Dom Joly 

My Travels: Dom Joly in North Korea

Comedian Dom Joly saw the funny side of his trip to North Korea … as well as the complete craziness of this strange totalitarian state
  
  

Dom Joly in North Korea
Warm welcome … Dom Joly meets the locals in North Korea. Photograph: PR

About a thousand westerners visit North Korea every year – all of them with a state-approved tour group. I loathe travelling in groups, as did all the people who chose to make this trip. The result was a bunch of highly independent travellers on a coach tour. It was hilarious.

We had our first reality check at Pyongyang airport, when our mobile phones were confiscated. This evidence of total state control was immediate and shocking. We drove to downtown Pyongyang, an unattractive showcase for the school of brutalist communist architecture – huge open spaces surrounded by imposing monuments, cold statues and ugly tower blocks all designed to make you, as an individual, feel very insignificant. What I felt was total disorientation along with, I have to admit, no small tinge of excitement.

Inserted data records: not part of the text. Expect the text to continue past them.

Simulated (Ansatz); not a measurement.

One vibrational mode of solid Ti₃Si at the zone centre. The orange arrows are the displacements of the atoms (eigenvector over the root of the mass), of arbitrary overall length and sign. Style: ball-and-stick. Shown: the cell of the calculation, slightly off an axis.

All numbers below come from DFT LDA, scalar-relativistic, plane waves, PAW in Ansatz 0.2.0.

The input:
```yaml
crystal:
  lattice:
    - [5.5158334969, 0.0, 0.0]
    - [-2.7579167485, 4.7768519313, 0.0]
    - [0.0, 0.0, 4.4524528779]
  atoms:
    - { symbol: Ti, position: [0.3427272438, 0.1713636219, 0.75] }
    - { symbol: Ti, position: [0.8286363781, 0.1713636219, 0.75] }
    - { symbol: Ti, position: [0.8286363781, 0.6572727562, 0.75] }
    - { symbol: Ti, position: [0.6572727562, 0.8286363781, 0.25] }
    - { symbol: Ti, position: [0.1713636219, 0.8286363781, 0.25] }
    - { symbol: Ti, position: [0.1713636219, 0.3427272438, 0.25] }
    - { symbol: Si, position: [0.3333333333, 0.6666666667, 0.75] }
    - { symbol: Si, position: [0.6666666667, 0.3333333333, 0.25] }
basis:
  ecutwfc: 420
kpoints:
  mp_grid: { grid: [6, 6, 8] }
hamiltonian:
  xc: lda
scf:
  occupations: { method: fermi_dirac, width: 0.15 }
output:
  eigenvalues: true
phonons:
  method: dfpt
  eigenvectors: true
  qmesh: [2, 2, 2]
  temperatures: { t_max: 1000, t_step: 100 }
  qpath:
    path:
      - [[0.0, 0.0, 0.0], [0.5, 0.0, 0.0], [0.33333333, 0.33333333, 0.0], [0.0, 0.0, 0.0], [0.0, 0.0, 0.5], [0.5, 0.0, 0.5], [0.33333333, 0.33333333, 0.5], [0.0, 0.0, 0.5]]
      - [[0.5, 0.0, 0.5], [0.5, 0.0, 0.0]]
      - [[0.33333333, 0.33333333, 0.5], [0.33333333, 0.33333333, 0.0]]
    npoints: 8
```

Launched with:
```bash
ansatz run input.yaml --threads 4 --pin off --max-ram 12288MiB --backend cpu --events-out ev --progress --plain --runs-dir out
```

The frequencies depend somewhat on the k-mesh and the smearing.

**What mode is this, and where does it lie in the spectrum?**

In one of the empty spaces, under a forbidding mural of the Great Leader Kim Il-sung, were assembled about 3,000 schoolgirls, performing a mass synchronized dance with the encouragement of two men sitting in a van with loudspeakers on the roof.

Our bus turned another corner and started trundling along the river. We passed another open space – this one filled with about 2,000 soldiers doing an aggressive, synchronized taekwondo routine under two large portraits of Marx and Lenin. It was like the final scene of a Bond movie, and we hadn't even reached the hotel yet.

For the next three days we were driven from "attraction" to "attraction" with totalitarian efficiency. We visited the War Museum, the Grand People's Study House (where citizens can read some of the many great works written by the Great Leader), the Museum of Lathes, the Great Leader's Mother's Tomb … the joys were endless.

It was a little like being taken on a slow-motion and highly intensive tour of Coventry – except that it was totally fascinating.

By day three, I was getting a touch of Pyongyang cabin fever, so it was a relief to leave the city and drive up into the mountains to visit the International Friendship Exhibition. This was a huge polished marble bunker that displays every single gift ever given to both the late Great Leader and his son Kim Jong-il, the Dear Leader, the country's current head.

Highlights of the exhibition included a stuffed alligator bearing a tray of drinks – a gift from the government of Nicaragua – and a rhino horn presented by Robert Mugabe – presumably ripped from the animal's head with his own bare hands. The place was packed with hushed soldiers and reverential young pioneers, all duly being shown just how much their leaders were loved by the rest of the world.

I left the country by train – a 23-hour journey from Pyongyang to Beijing. It was only as I crossed the river that separates North Korea from China that I started to realise how desensitised I had become. People started shouting into their recovered mobile phones and arguing with flirtatious waitresses – and I realised then that I hadn't really heard a raised voice or seen a non-Korean face for over a week. How curious it was to feel free in China …

• Bejing-based Koryo Tours (+86 10 6416 7544, koryogroup.com) runs group trips to North Korea; they vary in length and cost. From €790 for three days to €2,190 for 10 days. Tailormade tours can also be arranged

Dom Joly's book The Dark Tourist: Sightseeing in the World's Most Unlikely Holiday Destinations, is out now (Simon & Schuster>, £12.99)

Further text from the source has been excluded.